Text Tools
Anagram Solver - Find All Anagrams Instantly
Find all anagrams and sub-anagrams of any word or phrase. Unscramble letters and discover hidden words. Works entirely in your browser.
What Is the Anagram Solver?
The Anagram Solver instantly finds every word that can be formed from a set of letters. Enter any word or scrambled letters and discover exact anagrams (using all the letters) and sub-anagrams (using some of them), all processed locally in your browser.
What Is an Anagram?
An anagram rearranges all the letters of one word to form another. Classic examples include listen -> silent, race -> care, and eat -> tea. The solver checks every word in its built-in dictionary against the letter multiset you provide.
Sub-Anagrams
Sub-anagrams use some (but not all) of the available letters. They are useful for word games like Scrabble or Words With Friends where partial use of a rack is common.
How the solver works
The solver compares the letter multiset of each word in its built-in dictionary against the letters you enter. A word is a valid anagram if its letter multiset is identical to the input multiset; it is a valid sub-anagram if its multiset is a subset. All processing happens locally in your browser - no server call is made.
Famous anagrams
| Original word | Anagram |
|---|---|
| astronomer | moon starer |
| listen | silent |
| schoolmaster | the classroom |
| debit card | bad credit |
| conversation | voices rant on |
| the Morse code | here come dots |
Scrabble strategy tips
- Use the solver to find bingos: Playing all 7 tiles in one turn earns a 50-point bonus. Enter all 7 rack tiles to find bingo opportunities.
- Treat blank tiles as wildcards: Sub-anagram mode shows shorter words - a blank can stand in for any missing letter to extend plays.
- Prioritize high-value letters: Q, Z, J, and X are worth 8–10 points each. Searching for words containing these letters first can maximize your score.
- Longer words are not always better: A shorter high-value word placed on a triple-word or triple-letter square often outscores a long word on plain squares.
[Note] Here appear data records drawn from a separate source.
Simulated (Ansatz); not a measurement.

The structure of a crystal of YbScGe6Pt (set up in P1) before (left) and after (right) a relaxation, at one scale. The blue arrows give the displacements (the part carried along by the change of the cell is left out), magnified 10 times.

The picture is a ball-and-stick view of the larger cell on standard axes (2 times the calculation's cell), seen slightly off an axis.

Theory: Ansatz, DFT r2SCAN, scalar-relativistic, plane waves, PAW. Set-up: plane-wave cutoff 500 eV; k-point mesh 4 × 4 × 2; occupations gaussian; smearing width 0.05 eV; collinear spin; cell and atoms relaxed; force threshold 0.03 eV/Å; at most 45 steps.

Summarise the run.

Why longer words produce more results
The number of possible arrangements of n letters grows factorially: 3 letters have 6 arrangements, 5 letters have 120, 7 letters have 5,040. More importantly, sub-anagram results grow with the number of sub-multisets - for n distinct letters there are 2ⁿ − 1 non-empty subsets to check. A 5-letter input checks 31 possible subsets; a 10-letter input checks 1,023. In practice most subsets don't produce valid dictionary words, but the filtering work still scales, which is why results for long or common-letter inputs can number in the hundreds.